Ed Shanahan, The New York Times, December 31, 2019
Michael J. Reynolds, a New York City police officer, landed in Nashville on a Sunday morning in July 2018, court records show. He and six other men, two of whom he later identified as New York City officers, were on what was supposed to be a three-night bachelor-party junket.
About 18 hours later, Officer Reynolds, who is white, kicked in a black woman’s door in a drunken rage, threatening her and her sons with a racist slur and obscenities.
“I’ll break every bone in your neck,” he said in a rant that included two expletives. He then fled to his nearby Airbnb rental just before the police arrived.
Last month, he was sentenced to 15 days in jail and three years’ probation after pleading no contest to four misdemeanors as a result of the episode, court records show.
For weeks after the sentencing, though, he remained an officer, stirring a backlash against the New York Police Department. More than 10,000 people signed an online petition demanding his dismissal and supporting the woman whose home he invaded, Conese Halliburton.
“Michael Reynolds is a violent and dangerous racist who has no business carrying either a badge or a gun,” her lawyer, Daniel Horwitz, said via email. “Ms. Halliburton wants the N.Y.P.D. to fire him immediately so that he can’t hurt anyone else.”
The Police Department said last week that Officer Reynolds was on “modified duty” and that the disciplinary process was awaiting the Nashville case’s conclusion. Asked about the matter again on Monday, a top department official said the process “was moving forward and questioning will take place imminently.”
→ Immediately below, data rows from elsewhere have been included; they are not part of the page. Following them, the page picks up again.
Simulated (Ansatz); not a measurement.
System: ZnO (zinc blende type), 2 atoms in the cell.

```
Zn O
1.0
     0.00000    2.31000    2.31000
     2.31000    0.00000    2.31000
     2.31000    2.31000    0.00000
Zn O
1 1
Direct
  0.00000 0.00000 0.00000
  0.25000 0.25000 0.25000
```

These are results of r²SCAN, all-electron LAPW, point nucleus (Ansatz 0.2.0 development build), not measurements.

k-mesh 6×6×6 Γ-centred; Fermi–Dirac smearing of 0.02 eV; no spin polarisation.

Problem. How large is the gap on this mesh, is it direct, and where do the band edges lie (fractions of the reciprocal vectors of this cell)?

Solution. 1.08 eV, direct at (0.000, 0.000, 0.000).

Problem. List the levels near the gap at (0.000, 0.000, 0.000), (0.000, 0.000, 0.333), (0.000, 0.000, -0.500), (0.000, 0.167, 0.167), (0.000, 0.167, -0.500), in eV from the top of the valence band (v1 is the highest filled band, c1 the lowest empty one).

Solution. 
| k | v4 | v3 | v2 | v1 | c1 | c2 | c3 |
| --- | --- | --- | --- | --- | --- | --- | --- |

On Thursday, the Police Department said Officer Reynolds had quit the department effective immediately.
“He will receive no pension or health benefits, nor will he be allowed to carry a firearm,” said Devora Kaye, the acting deputy commissioner for public information. “His actions are wholly inconsistent with the values and standards the New York City Police Department expects and demands of its officers.”
Officer Reynolds, 26, had apologized in court for the episode and claimed that he had no memory of it because he had been drinking heavily.
“I’m sorry,” he testified. “I made a mistake. I consumed too much alcohol.”
Officer Reynolds’s crimes did not occur in the line of duty, nor did he cause physical injuries. But Ms. Halliburton testified that he had done significant psychological damage.
“My kids want to move,” she said at the sentencing on Dec. 6.
The episode, some of which, including audio of Officer Reynolds’s ranting, was captured by a neighbor’s security cameras, began shortly after 2:30 a.m. on July 9, 2018.
After being charged with aggravated burglary and assault, he pleaded no contest in September to aggravated criminal trespassing and three counts of assault. He is to report to jail on Jan. 15 if he does not appeal his sentence before then.
In arguing that Officer Reynolds, a five-year Police Department veteran previously assigned to the 33rd Precinct in Upper Manhattan, deserved jail time, Brian Ewald, the prosecutor, said Officer Reynolds and his friends had tried to “bully their way through this or out of this.”
“Keep quiet, don’t tell anybody a thing and we’ll get out of this,” Mr. Ewald said in describing the men’s attitude. “You know, we went, we cut up in another city, what happens in Nashville stays in Nashville, let’s get out of town early and live our lives.”